By Tom Elias
On the day Gov. Jerry Brown returned to his office after 12 days wandering around Europe preaching the ills of climate change and the current United States response to it, a Los Angeles judge unsealed the latest evidence of corruption among his appointees here at home.
The key revelation in documents made public after more than a year of secrecy once again spotlights the California Public Utilities Commission – made up primarily of trusted former Brown aides. Other problem areas also festered during Brown’s absence.
The documents show the PUC asked the Legislature for $6.045 million in early 2016 to pay private lawyers for allegedly helping it comply with subpoenas and search warrants in the state attorney general’s ongoing criminal investigation of a highly questionable settlement that now sees consumers paying about 70 percent of the cost for shutting down the San Onofre Nuclear Generating Station. The new money comes atop $5.2 million in public money the commissioners paid their lawyers since 2015.
That essence of the San Onofre settlement was reached during a secret meeting between leaders of the PUC and the Southern California Edison Co. in a luxury hotel in Warsaw, Poland almost half a decade ago.
Under pressure, the PUC has reopened its decision on that agreement, which precluded public hearings that might have spotlighted Edison’s key role in causing the plant’s shutdown.
The documents demonstrate that once the PUC got its new funds, the private law firm it hired fought the investigation, rather than cooperating with it, as the PUC had promised. Among other things, those private lawyers questioned the validity of a key search warrant and tried to assert the Warsaw meeting was legal – even though the commission had already fined Edison for not formally reporting it.
(Irony: The commission was in on the meeting, but fined other participants for not reporting. Meanwhile commissioners neither reported the meeting to the public nor fined their own participant.)
Said San Diego consumer lawyer Maria Severson, one of two attorneys who won release of the long-hidden documents, “There were sufficient facts in the (subpoenas) to lead to a strong suspicion of guilt,…nonfeasance and even malfeasance (and) probable cause (to believe) that they conspired to obstruct justice or the administration of the laws.”
Brown said nothing about the released documents, and has refused comment repeatedly about dubious PUC moves. He has yet to criticize any of his commission appointees, while they refuse repeated requests to furnish a legal justification for use of public funds to defend commissioners in a criminal investigation.

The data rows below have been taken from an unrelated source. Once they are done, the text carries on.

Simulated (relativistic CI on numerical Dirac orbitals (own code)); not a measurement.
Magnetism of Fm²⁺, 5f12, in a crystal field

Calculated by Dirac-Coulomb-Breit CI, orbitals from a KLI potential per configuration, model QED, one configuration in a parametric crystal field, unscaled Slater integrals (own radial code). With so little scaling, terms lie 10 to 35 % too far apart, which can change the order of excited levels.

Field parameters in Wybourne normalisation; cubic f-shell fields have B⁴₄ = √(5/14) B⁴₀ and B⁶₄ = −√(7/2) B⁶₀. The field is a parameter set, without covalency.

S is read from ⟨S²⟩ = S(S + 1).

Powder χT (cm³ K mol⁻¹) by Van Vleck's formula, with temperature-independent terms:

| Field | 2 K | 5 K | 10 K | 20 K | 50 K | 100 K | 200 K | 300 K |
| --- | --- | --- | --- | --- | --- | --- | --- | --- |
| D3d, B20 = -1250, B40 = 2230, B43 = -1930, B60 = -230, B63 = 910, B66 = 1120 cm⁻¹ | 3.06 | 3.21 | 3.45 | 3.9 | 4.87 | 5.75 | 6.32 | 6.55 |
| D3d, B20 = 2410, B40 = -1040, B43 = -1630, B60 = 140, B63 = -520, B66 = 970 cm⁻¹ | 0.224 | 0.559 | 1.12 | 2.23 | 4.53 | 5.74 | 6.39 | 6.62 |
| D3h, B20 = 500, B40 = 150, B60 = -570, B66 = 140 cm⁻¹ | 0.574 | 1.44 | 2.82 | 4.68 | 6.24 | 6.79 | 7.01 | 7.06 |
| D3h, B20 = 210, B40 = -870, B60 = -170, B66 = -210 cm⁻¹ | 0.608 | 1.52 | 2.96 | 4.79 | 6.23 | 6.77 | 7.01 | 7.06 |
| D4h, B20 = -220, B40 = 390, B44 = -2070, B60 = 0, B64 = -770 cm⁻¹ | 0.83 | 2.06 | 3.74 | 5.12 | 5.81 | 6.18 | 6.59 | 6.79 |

Meanwhile, the PUC issued a written statement insisting it “has cooperated with the attorney general’s office though every step of the investigation.” That’s not what the judge, William C. Ryan, concluded when he wrote that “The PUC has withheld hundreds of documents, claiming…privilege.”
State Assembly Speaker Anthony Rendon, whose house okayed the funding, added in an email that “I believe the PUC can expect vigorous examination (from lawmakers).”
As this went on, Brown also was mute about admitted interference by aides to University of California President Janet Napolitano with an audit of UC. While state auditor Elaine Howell asked UC regents to consider disciplining those who interfered with the audit, Brown said nothing, even though he has been an ex-officio regent for many years.
It’s hard to believe Napolitano didn’t know what her aides were up to. When football or basketball coaches’ assistants break rules, the head coach is usually fired. Why not Napolitano?
Nor did Brown punish Energy Commission members for handing out tens of millions of gasoline tax dollars to a company headed by a former academic who advised that commission’s staff on how to evaluate grant applications for hydrogen highway funds, then quit his university job and three months later filed a multimillion-dollar grant application that was accepted.
Instead of firing or disciplining the commission chairman who enabled this obvious conflict of interest, Brown reappointed him.
The time is long gone when Brown could plausibly deny knowing of the corruption among his appointees or others in whose choice he had a hand, like Napolitano.
It’s all part of a pattern of not merely corruption, but complete unaccountability in Brown’s administration, where top appointees usually continue in prestigious, powerful jobs no matter what misdeeds they do or okay.